Completely agree. Maybe the feature can be enabled for teachers instead of students so that teachers can engage in dialogue with students and propose scenarios with them to help guide them towards this ideal mindset.

The issue is such a large cultural one when it comes to grade obsession and disabling this feature won't solve the bigger issue. Hopefully, it can a step in that direction as students can be grade conscious without being grade obsessed.

Thanks for your thoughts!

kona
Community Coach
Community Coach

I really like the idea of Instructors having access to the what-if feature for students. As it is I have to go into Beta or the Test environment of Canvas to play around with grades to see what a student needs to pass the course or to get a certain grade. 

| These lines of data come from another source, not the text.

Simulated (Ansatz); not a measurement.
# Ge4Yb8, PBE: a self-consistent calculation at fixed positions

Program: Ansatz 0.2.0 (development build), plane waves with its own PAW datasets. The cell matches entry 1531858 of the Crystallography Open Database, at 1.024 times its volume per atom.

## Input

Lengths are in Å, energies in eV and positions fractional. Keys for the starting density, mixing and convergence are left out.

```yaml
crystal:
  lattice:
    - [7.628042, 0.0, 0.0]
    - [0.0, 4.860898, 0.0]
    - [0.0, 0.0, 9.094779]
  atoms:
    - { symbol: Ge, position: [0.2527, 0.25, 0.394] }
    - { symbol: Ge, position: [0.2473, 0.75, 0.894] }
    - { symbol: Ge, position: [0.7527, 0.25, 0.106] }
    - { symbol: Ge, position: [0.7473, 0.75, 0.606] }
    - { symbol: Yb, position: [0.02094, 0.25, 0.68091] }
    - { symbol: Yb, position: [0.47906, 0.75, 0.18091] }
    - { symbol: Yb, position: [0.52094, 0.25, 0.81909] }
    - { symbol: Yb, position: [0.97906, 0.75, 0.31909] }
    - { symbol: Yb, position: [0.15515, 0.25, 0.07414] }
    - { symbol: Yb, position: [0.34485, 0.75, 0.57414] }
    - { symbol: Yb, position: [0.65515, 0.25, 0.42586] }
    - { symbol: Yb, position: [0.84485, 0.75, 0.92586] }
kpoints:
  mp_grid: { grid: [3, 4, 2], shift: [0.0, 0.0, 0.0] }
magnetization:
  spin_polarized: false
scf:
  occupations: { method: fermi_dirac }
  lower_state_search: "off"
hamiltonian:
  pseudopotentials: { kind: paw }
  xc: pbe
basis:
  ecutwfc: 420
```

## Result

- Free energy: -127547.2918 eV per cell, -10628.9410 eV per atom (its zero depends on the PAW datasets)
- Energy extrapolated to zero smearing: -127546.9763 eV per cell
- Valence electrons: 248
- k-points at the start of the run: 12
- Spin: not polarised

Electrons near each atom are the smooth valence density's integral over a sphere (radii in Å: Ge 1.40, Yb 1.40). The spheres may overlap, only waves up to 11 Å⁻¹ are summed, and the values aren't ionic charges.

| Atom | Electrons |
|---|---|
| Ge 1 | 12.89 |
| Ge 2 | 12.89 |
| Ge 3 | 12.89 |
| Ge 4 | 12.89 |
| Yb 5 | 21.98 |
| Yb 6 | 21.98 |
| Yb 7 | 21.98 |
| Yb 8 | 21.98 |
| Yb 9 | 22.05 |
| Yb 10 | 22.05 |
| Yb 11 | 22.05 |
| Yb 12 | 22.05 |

And yes, grade obsessed isn't cool. Grade aware is awesome! 🙂

lindsay_henry
Surveyor II

Debating the merits of the "what if" feature isn't the point. The objective is to give teachers the choice. If you like it, enable it. If you don't, then disable it.

Sent from my iPhone

Stefanie
Community Team
Community Team

 @lindsay_henry , if you're interested in seeing the what-if feature available for instructors, please add your feedback and vote to https://community.canvaslms.com/ideas/5185-what-if-grading-for-instructors : it's open for voting, and the date header with old dates on it simply indicates the period in which it was originally put up for vote before being reinstated in March 2017 as part of our revamped ideation process.

kblack
Community Member

TOTALLY agree with you, Kona.  As long as education has a grading system, students are going to obsess about them.  Lindsay, have you tried simply disabling the GRADES menu item altogether in Canvas since you feel that strongly about it?  Students would still see grades by heading to the individual assignment details (and from the Assignments landing page), but I believe that essentially turns off the "What-If" capability.  But, like Kona and others, I make a point of telling all of my own students about this capability, and they love it.

lindsay_henry
Surveyor II

Great - thank you!

lindsay_henry
Surveyor II

As a school, we have a uniform menu for the students to navigate, so turning off the "Grades" menu wouldn't be an option.  Many students do love the feature and some of them use it the way we would hope they would (to make informed decisions, be more aware of their performance, etc.) but many of them don't.  And you're right, kids will always be obsessed with grades as long as they feel the pressure to perform at a high-level, but the concern amongst myself and some of my colleagues is that the "what if" feature can enable kids to be more grade-obsessed than they would prior to the tool. Knowing their grade and how it's calculated is without a doubt essential to a student's ability to monitor their progress and stay on top of their assignments but the "what if" feature isn't necessary to help kids be grade-aware and proactive about their performance in class.  If teachers and students love it, then a teacher can enable it and continue doing what they're doing.  But for some teachers, this function fuels the grade-obsessiveness and they'd like to have the ability to disable it if they feel it will help.  As I mentioned earlier, I'm not debating the merit of "what if"... I'm simply advocating that teachers have more choice when it comes to these features. 

kblack
Community Member

Understood, Lindsay.  I'm also a Canvas administrator, so admittedly I use it as a way to help convince faculty to a.) use Canvas, and b.) be transparent with grades.  And I'm usually all for faculty being in control of their classes, believe me.  (Most recently, the "Missing" and/or "Late" icons that are now appearing in student gradebooks and causing a certain degree of consternation I would love to have as something that faculty could choose to turn on or off.)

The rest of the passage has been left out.